The terminal 13 and the terminal 13, for example, the vehicle-mounted device and other devices (such as other vehicle-mounted devices, mobile phones, road side units (RSU), or the like), communicate with each other over a direct communication interface (for example, a PC5 interface), and the communication link over the direct communication interface is accordingly referred to as a direct link or sidelink. The sidelink communication indicates that the direct communication data transmission between the terminals is achieved over the SL, and is different from the traditional cellular system in which the communication data is received or transmitted over the access network device. Thus, the sidelink communication has the characteristics of short delay and low overhead, and is suitable for the communication between two terminals at near geographical locations (such as a vehicle-mounted device and other peripheral devices at near geographical locations). It should be noted that in FIG. 1, only the vehicle-to-vehicle communication in the V2X scenario is taken as an example, and the sidelink technology is applicable to the scenario where various terminals directly communicate with each other. In other words, the terminal in this application refers to any type of equipment that achieves communication using the sidelink technology. In other words, the terminal in the present disclosure is any device carrying out the communication using the sidelink technology.

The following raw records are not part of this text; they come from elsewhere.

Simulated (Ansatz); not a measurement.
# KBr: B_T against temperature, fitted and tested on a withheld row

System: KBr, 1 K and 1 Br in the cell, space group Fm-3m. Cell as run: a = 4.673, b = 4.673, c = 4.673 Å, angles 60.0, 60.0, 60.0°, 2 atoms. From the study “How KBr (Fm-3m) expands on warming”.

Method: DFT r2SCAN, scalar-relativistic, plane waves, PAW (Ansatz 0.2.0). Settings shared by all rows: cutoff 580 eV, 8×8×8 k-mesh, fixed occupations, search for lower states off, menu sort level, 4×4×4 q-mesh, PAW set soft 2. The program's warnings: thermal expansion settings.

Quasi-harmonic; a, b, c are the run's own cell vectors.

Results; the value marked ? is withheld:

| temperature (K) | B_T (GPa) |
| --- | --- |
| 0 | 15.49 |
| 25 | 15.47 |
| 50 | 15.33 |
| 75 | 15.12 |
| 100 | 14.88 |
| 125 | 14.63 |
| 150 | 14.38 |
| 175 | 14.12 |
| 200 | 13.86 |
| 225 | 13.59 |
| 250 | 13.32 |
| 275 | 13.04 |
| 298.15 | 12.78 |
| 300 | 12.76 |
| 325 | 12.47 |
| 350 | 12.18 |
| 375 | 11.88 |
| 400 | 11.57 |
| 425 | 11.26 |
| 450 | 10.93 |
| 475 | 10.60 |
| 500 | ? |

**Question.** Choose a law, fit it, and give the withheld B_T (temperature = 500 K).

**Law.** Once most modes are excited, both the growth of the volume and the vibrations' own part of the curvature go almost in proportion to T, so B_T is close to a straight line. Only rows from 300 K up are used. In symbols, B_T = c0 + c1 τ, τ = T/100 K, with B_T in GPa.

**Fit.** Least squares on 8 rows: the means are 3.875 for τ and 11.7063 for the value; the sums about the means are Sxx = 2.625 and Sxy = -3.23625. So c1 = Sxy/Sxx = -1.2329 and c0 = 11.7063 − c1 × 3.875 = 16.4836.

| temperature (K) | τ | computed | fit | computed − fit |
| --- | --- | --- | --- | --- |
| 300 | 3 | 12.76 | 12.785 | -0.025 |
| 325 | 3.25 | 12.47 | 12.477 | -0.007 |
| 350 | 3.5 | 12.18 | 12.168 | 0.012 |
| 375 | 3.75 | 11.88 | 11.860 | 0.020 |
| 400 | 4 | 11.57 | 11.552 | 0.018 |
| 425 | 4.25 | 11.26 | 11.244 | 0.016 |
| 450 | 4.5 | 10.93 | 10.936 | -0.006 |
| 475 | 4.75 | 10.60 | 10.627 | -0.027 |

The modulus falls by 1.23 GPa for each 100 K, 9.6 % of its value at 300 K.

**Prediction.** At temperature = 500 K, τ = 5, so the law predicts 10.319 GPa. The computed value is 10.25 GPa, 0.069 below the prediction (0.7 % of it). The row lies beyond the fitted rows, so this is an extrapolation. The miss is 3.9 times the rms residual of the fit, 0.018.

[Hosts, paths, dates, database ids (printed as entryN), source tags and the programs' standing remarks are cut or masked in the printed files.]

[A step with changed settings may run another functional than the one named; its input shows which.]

The “5G NR system” in the embodiments of the present disclosure is also referred to as a 5G system or a NR system, and those skilled in the art can understand the meaning. The technical solutions in the embodiments of the present disclosure are applicable to the 5G NR system and evolved systems of the 5G NR system.

The user equipment (UE) in the embodiments of the present disclosure has the same meaning as the terminal, and the UE and the terminal are exchangeable. The network side in the embodiments of the present disclosure may be construed as at least one of an access network, a core network, an access network device, or a core network device.

The sidelink communication is categorized into sidelink communication within the network coverage, sidelink communication partially within the network coverage, and sidelink communication outside the network coverage based on network coverage of the communicated terminal.

FIG. 2 is a schematic diagram of a network architecture of sidelink communication within the network coverage. All terminals 13 in sidelink communication are within a coverage range of the same access network device 14, and all terminals 13 achieve the sidelink communication based on the same sidelink configuration by receiving the configuration signaling of the access network device 14.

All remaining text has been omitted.